Wednesday, January 2, 2013

sydney harbor bridge climb

today i did the sydney harbor bridge climb.  i had it all figured out how to sneak my camera under my jumpsuit but in the end we had to go through 2 metal detectors and i got a smack down.

sure, no cameras are allowed for safety reasons but there are so many great pictures to be taken from that view, 134 meters above water.  and i failed.

the climb itself wasn't very challenging, there are 2 sets of steps on the way up then mostly just walking plank walkways or gradual stairs.  at one point you pop up between lanes of traffic and that was pretty neat, on the way down i was between 2 trains on the other side.

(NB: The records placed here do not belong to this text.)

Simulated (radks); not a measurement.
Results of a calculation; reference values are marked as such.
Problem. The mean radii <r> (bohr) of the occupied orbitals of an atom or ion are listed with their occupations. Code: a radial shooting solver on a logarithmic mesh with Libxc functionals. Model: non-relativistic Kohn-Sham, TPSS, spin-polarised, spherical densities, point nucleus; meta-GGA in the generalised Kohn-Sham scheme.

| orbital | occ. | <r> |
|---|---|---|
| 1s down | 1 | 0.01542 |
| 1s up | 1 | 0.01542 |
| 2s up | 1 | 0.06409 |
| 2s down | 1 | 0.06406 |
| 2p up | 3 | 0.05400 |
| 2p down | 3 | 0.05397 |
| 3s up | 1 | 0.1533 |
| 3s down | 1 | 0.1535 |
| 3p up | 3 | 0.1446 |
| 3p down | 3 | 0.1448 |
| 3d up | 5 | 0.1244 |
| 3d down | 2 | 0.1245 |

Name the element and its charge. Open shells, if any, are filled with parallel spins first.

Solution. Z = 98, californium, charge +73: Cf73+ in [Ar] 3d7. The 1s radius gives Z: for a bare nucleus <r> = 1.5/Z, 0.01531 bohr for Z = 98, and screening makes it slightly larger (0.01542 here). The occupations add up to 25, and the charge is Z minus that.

the entire time you have a safety leash attached to a steel cord that runs the entire length of the trip. you hook on at the very beginning and there's no way to unattach (i tried that too).  the safety cord has anchors into the bridge steel every few feet and the leash has a big ball with teeth where it attaches so its able to go past each anchor without disengaging.  i've never seen anything like that and it was sorta fascinating how it worked.

the climb starts slightly above ground level and you walk the first planks right above the cars on the highway.  a set of stairs takes you to the upper level planks and you're at the height of the opera house and some of the taller buildings.  the second set of stairs takes you to the very top arch of the bridge and then you walk along the top, level with almost all of the highest buildings in the city.  except for the wind blowing a gazillion miles an hour it always felt safe.

our guide stopped us every few feet to talk about bridge construction, people that died, pointing out landmarks, etc.  at one point we saw a giant yellow rubber duck in the harbor the even she hadn't seen before, it must have been 2 stories tall.

our guide took alot of pictures at the top and i bought a couple, i'll get them posted at some point.  then we crossed the top of the arch and walked back down the other side for the other views.

the bridge climb itself was interesting but what really amazed me was the assembly line efficiency of this company.  there are groups of 14 that start every 5 minutes, all day long.  there are sunrise climbs, sunset climbs and nite climbs.  thousands of people per day.

each group gets called and there is a form to fill out and you blow a breathalyzer test.  the next room gets you a jump suit.  next stop is a belt and leash, then a quick set of demonstration stairs to see what its like and try out your safety leash.  next stop is supplies (hats, croakies, handkerchiefs), jackets for the cold top, then finally radios so you can hear your guide throughout the trip.  everything gets safety clipped to rings on your suit or your belt.

every station has all of the supplies in the exact order you need them, all the equipment is perfectly maintained, and each group files through each section 5 minutes apart and gets fitted.  the reverse is done when you return.  it was a great setup.

it did cost a little more than i would have liked, around $250, but i had to do it.  in total it was 3.5 hours and well over half of that was on the bridge.  there are something like 1400 steps round trip.

i'm leaving for cairns tomorrow, so ready to get out of the city.  time to start diving the reef.